Solved – Scikit-learn’s Gaussian Processes: How to include multiple hyperparameters in kernel/cov function

gaussian processmachine learningscikit learn

I'm using the scikit-learn's implementation of Gaussian processes. A simple thing to do is to combine multiple kernels as a linear combination to describe your time series properly. So I'd like to include both the squared exponential kernel and the periodic kernel. Linear combinations of valid kernels produce valid kernels, and same goes for multiplying valid kernels (given by Rasmussen and Williams).

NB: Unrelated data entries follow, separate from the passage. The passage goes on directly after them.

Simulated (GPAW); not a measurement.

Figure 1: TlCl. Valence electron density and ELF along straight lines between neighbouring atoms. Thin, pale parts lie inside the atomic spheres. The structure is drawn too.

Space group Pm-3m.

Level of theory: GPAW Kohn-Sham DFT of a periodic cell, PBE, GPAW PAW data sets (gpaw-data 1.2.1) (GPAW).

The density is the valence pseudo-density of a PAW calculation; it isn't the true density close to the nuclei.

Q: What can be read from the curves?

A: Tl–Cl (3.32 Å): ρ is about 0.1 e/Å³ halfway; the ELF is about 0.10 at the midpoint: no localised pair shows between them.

Unfortunately I haven't figured out how to give the theta parameters properly to the model. For example, if we have:

$$
k_{Gauss}(x,x') = \exp{(\theta (x-x')^2)}
$$

then it is alright (this is how the squared-exponential kernel is defined in scikit-learn). But if I wanted:

$$
k_{Gauss}(x,x') = \theta_0 \exp{(\theta_1 (x-x')^2)}
$$

then it is impossible, it seems. The $\mathbf{\theta}$ thing is supposed to be an array, in case you have multiple dimensions/features (even though scikit-learn doesn't support multidimensional GPs, someone developed it, and it will be merged soon). So there is one row with the columns being the parameter in such-and-such dimension. But you cannot have more rows, otherwise it screams at you.

So question: has anyone actually been able to use kernels that use more than one hyperparameter? If so, what am I doing wrong? And if it is indeed not possible with the current code in scikit, does anyone have some tips on how to extend it so that it can? This is a really important feature that I need. Thanks.

Best Answer

On scikit-learn==0.14.1.

$\theta_0$ can be a vector. The following code works for me.

import numpy as np
from sklearn.gaussian_process import GaussianProcess
from sklearn.datasets import make_regression
X, y = make_regression()
bad_theta = np.abs(np.random.normal(0,1,100))
model = GaussianProcess(theta0=bad_theta)
model.fit(X,y)

You can pass any kernel you want as the parameter corr. The following is the radial basis function that sklearn uses for Gaussian processes.

def squared_exponential(theta, d):
    """
    Squared exponential correlation model (Radial Basis Function).
    (Infinitely differentiable stochastic process, very smooth)::

                                            n
        theta, dx --> r(theta, dx) = exp(  sum  - theta_i * (dx_i)^2 )
                                        i = 1

    Parameters
    ----------
    theta : array_like
        An array with shape 1 (isotropic) or n (anisotropic) giving the
        autocorrelation parameter(s).

    dx : array_like
        An array with shape (n_eval, n_features) giving the componentwise
        distances between locations x and x' at which the correlation model
        should be evaluated.

    Returns
    -------
    r : array_like
        An array with shape (n_eval, ) containing the values of the
        autocorrelation model.
    """

    theta = np.asarray(theta, dtype=np.float)
    d = np.asarray(d, dtype=np.float)

    if d.ndim > 1:
        n_features = d.shape[1]
    else:
        n_features = 1

    if theta.size == 1:
        return np.exp(-theta[0] * np.sum(d ** 2, axis=1))
    elif theta.size != n_features:
        raise ValueError("Length of theta must be 1 or %s" % n_features)
    else:
        return np.exp(-np.sum(theta.reshape(1, n_features) * d ** 2, axis=1))

It looks like you're doing something pretty interesting, btw.